In the context of Information Retrieval, some papers like this one talk about Aggregate Precision-Recall curves (cf figure 3). What is the difference between these curves and Precision-Recall curves ? The authors of this paper seem to make a difference between the two, because they describe the curves shown in figure 4 as Precision-Recall curves and not Aggregate Precision-Recall curves (cf section 4.5)
Aggregate vs. Non-aggregate P&R Curves
In general, there is a difference between precision-recall curves and aggregate precision recall curves. You typically create a precision-recall curve for a single query (query=entity in this paper) given a system -- by slicing up the ranking and calculating both precision and recall at every point, you can plot this curve.
When you have a few hundred queries (entities), as is typical in papers, you can't show a few hundred graphs (nor could humans interpret them...), so what you do is average the curves somehow. They are referring to this as "aggregate" precision recall curves in this work. It is a little unfortunate they do not specify their aggregation method, but it would be reasonable to assume they use the mean, which is quite typical for these curves. I like to mention the software package I used to do it in situations like this, since it's difficult to know exactly how to group recalls across queries.
On your more specific question (about Figures 3 & 4):
They're not actually making a difference between Figure 3 and Figure 4 in this paper; they're just less precise in their references to Figure 4. At the very end of section 4.1 (Dataset and Evaluation Metrics) they mention that they
report both the aggregate curves precision/recall curves and Precision@N (P@N) in our experiments
This is a typical convention of papers. Unless specifically stated otherwise, you can assume that graphs and measures refer to those described in a setup section like this one.
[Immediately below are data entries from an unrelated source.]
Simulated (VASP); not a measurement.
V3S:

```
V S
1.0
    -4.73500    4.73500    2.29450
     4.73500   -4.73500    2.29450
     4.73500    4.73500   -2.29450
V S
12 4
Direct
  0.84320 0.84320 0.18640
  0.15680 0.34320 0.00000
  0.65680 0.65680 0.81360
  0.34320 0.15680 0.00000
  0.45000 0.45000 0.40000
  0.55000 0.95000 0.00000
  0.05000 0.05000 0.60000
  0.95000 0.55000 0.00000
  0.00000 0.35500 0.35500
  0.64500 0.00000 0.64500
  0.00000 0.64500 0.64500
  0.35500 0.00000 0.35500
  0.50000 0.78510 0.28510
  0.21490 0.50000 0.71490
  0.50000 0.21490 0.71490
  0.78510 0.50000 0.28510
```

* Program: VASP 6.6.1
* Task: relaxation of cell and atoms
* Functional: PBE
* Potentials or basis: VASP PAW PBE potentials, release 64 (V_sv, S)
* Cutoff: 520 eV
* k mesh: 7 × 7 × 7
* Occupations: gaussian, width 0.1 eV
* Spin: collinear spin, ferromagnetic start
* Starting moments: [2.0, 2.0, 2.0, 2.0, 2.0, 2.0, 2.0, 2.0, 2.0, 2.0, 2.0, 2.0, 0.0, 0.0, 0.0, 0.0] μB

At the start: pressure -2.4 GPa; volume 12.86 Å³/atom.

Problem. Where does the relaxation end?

There are multiple relations considered. For each one of them, we order the instances discovered from the test set with respect to the confidence score (which is encoded in the output of the network), and report the precision and recall values. Once this is done for all the relation types, the precision and recall curves are averaged, so that in final we only have ONE list of precision recall values parameterized by the number of retrievals. How exactly the average is computed is not clearly stated in the paper. The plot of this list is what is referred to as the aggregate precision-recall curve. Thanks to @John Foley!